About Me

My photo
This blog is the work of an educated civilian, not of an expert in the fields discussed.

Sunday, September 24, 2023

More on 14A, sec. 3

My last entry on the third section of the Fourteenth Amendment was an attempt to address a range of issues in one post. 

Since one article spent over one hundred pages on the provision (without addressing all issues), surely it is not a comprehensive effort. Various things were not covered in much detail.  

Let us first step back and look at the amendment as a whole. After the Civil War and the prohibition of slavery and involuntary servitude [some form still allowed for those duly convicted of a crime], more was needed to truly protect republican values.  This involved equality, basic rights, and the choosing of representatives to protect them.  Meanwhile, there was no obligation to pay the debts of those who rebelled against our government.

The Fourteenth Amendment covers this ground. It protects birthright citizenship (no matter your parents' origins), rights (in a threefold way: privileges or immunities, equal protection, due process), and does so on a national level.  States could not deny rights and Congress (the fifth section, unlike the original Bill of Rights, expressly gave them power to do so) had the authority to enforce these rights.  

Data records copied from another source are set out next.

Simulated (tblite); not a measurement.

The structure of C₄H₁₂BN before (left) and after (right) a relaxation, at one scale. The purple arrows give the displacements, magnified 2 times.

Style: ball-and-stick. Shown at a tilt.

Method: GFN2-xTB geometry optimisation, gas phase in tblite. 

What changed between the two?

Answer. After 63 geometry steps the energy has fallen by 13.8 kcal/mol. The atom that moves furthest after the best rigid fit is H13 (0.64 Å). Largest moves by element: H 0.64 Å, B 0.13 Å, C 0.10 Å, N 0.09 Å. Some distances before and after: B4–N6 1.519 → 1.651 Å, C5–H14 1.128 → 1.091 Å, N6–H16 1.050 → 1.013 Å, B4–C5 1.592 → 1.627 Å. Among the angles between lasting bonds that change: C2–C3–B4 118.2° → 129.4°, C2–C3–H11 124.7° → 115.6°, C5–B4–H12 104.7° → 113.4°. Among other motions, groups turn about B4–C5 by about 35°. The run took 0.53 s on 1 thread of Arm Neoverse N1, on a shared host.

The second section addresses how the people were counted for purposes of determining how House congressional delegations.  The old rule counted slaves as 3/5 of a person.  Now, all blacks would be counted as one person.  Would the former Confederate states (and not just them!) abuse the privilege and still violate the voting rights of some people?  A penalty was inserted to reduce the delegation of states who did this.  

[A supporter of the 14th, sec. 3 route has previously lamented how this provision is not enforced.  The 15th Amendment soon was ratified as was other amendments to address voting discrimination.  But, the provision is quite broadly worded and covers more ground. As to the limitation to "men," the 19th Amendment overrode that limitation.]

The third section (with only a supermajority vote of both houses allowing override) carefully kept any disloyal people out of the local and federal government.  The fourth section made sure the debts of the federal government were honored, especially since the costs of the Civil War would linger on for years.  But, no debts for the other side or slaves could be honored.  It might be argued that even Confederate pensions passed in Southern states in the years after the Civil War violated this provision.  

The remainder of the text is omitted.